I have a long, lazy sequence that I want to reduce and test lazily. As soon as two sequential elements are not =
(or some other predicate) to each other, I want to stop consuming the list, which is expensive to produce. Yes, this sounds like take-while
, but read further.
I wanted to write something simple and elegant like this (pretending for a minute that every?
works like reduce
):
(every? = (range 100000000))
But that does not work lazily and so it hangs on infinite seqs. I discovered that this works almost as I wanted:
(apply = (range 100000000))
However, I noticed that sequence chunking was resulting in extra, unnecessary elements being created and tested. At least, this is what I think this is what happening in the following bit of code:
;; Displays chunking behavior in groups of four on my system and prints 1 2 3 4
(apply = (map #(do (println %) %) (iterate inc 1)))
;; This prints 0 to 31
(apply = (map #(do (println %) %) (range)))
I found a workaround using take-while
, and count
to check the number of elements taken, but that is rather cumbersome.
Should I politely suggest to Rich Hickey that he make some combination of reduce
and every?
short circuit properly, or am I missing some obvious way that already exists?

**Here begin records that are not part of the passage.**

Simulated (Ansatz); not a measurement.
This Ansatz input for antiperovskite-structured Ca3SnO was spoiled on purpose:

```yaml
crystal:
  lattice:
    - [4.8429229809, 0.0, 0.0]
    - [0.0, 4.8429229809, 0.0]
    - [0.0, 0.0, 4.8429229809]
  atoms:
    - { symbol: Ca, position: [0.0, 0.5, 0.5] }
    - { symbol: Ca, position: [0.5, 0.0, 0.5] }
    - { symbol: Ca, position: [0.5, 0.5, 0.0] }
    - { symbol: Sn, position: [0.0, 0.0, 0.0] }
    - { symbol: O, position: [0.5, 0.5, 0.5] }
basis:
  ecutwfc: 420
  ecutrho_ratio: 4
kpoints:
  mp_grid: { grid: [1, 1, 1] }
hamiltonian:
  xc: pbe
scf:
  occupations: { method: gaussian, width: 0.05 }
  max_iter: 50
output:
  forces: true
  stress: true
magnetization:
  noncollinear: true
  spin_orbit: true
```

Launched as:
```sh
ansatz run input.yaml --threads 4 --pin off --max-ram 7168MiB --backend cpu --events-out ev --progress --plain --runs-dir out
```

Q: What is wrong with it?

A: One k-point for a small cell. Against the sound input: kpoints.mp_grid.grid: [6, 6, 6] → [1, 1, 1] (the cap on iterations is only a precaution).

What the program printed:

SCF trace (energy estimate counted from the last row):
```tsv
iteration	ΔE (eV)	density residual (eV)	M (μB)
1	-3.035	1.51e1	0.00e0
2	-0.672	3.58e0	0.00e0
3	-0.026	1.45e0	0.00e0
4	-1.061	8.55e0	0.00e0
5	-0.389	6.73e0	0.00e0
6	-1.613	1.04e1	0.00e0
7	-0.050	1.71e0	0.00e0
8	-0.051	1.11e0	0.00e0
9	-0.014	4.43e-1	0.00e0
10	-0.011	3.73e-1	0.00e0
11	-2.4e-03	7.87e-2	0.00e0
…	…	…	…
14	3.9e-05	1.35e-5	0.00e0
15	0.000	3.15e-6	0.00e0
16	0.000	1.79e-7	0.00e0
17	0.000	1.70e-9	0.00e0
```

EDIT: Two kind people posted solutions for avoiding chunking on the lazy sequences, but how do I avoid chunking when doing the apply
, which seems to be consuming in chunked groups of four?
EDIT #2: As Stuart Sierra notes and I discovered independently, this isn't actually chunking. It's just apply acting normally, so I'll call this closed and give him the answer. I included a small function in a separate answer to do the reduce'ing part of the problem, for those who are interested.